The following is an attempt at explaining the basics of an SQL query, and more importantly how I believe you can best think through them. All queries can be broken down into the basics of this declarative language.
I recently helped a co-worker read through a large SQL query with a few dozen joins and left joins, alias, and recursions. He is mostly a front-end integrator and although he has been tinkering with SQL for years, he never really understood the basics. I realize that unless you have to write SQL, many front-end developers work from the API layer, where database interaction has been highly abstracted, and with only brief interactions, many do not realize how easy it is to know the fundamentals. I do not address subqueries, stored procedures or vendor-specific syntax. This example is just the foundation, yet everything builds up from it and can be broken down into it.
Declaring what you want by selecting, joining, and aliasing in the development of readable SQL queries.
SELECT [what] FROM [location] WHERE [a condition is true]
[what] is the columns you want back. The statement “SELECT *” litters hundreds of examples and is often scattered though sloppy code. “SELECT *” is generally an anti-pattern, it hides your dependencies, even if you genuinely want everything, it is not clear in that statement what everything is. SQL is declarative and so you should declare something, rather than being vague.
Designing a Query
Start with the analog. A proper database schema is going to be as generic as possible, typically to accommodate a broader set of requirements than your specific query. Design the query to declare what you want from the database and use aliases to abstract the underlying implementation.
We are going to make a Paleo Bowl (I live on these things.) For this meal, we need meat, vegetable, and dressing. So I might start my query like this.
SELECT meat, price
I know what it is that I want, so I declare it. I know I can get it at the grocery store in the meat aisle, so I declare that as well.
SELECT meat FROM meat_aisle
I have some preferences, so I declare a specific as a condition.
SELECT meat, price FROM meat_aisle WHERE meat_type = "tri-tip"
The example above is an analog, stores in my area do not take orders directly via SQL, although they nearly all do in their inventory and point-of-sale systems. I can take this abstract query and make it concrete. In fact, this is how I design all my queries. I start with an abstract query based on my requirements, and refactor back to the physical entities. This use of abstraction is what makes aliases so great. However, I often see them used merely to make code smaller, and I think that is a shame. Today I saw a query on a Drupal module use an alias to reduce a table called field_collection_field_data_value to fcfdv. That is like Mr. Solzhenitsyn asking you to call him slzhntsyn for short; it got shorter but not easier.
Here is how I use aliases, I start with them, by keeping my straw query above but tying it to a real table. The database has a table called “product” however to my analog example it is a meat aisle, so I declare it as such with an alias.
SELECT meat, price FROM product AS meat_aisle
“product” does not have a column called meat. In this database, it is called type. I use meat to alias type, since that is the condition I will be putting on it.
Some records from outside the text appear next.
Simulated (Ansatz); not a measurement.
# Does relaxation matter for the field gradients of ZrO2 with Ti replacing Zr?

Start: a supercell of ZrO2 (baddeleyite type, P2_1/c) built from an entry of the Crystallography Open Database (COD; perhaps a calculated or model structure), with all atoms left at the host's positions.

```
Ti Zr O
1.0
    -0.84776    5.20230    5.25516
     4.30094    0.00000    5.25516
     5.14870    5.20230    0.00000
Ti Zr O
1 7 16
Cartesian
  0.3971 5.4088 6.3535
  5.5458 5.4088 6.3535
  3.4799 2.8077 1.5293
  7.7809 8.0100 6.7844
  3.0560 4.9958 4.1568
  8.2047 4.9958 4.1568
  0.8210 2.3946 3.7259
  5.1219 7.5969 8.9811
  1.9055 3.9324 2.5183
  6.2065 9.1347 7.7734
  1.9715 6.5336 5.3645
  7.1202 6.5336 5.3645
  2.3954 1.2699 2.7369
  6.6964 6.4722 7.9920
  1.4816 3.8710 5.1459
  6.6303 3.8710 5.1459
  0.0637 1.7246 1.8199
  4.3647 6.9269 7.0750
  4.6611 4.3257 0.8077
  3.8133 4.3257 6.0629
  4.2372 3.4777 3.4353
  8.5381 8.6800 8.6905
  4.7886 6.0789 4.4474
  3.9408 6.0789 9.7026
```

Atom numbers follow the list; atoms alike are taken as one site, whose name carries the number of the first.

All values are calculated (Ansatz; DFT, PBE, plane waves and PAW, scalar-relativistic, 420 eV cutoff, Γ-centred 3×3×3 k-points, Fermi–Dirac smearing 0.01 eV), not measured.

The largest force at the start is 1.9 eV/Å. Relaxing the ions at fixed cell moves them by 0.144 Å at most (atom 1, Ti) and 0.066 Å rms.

SELECT meat_aisle.type AS meat, meat_aisle.price as price FROM product AS meat_aisle WHERE meat_aisle.type = "tri-tip"
meat, price tri-tip, 699
It might seem strange at first to alias the beautifully generic product table to a specific like “meat.” However, I know I need other ingredients and may be joining the same product table multiple times, and calling “product,” “product2” is a terrible thing, but encountered too often. SQL is a declarative language for humans to interact with databases. The SQL should be readable by both.
My query should not be concerned about describing the underlying schema; the database does a great job at that. My query is best understood by clearly representing what I am trying to accomplish with it.
If you are interested in really mastering SQL, I can highly recommend three books that got me through some of the most incredibly intricate database designs with challenging and unique requirements. Thanks to Joe Celko, I have successfully developed numerous queries that have been efficiently processing millions of records every day for over a decade.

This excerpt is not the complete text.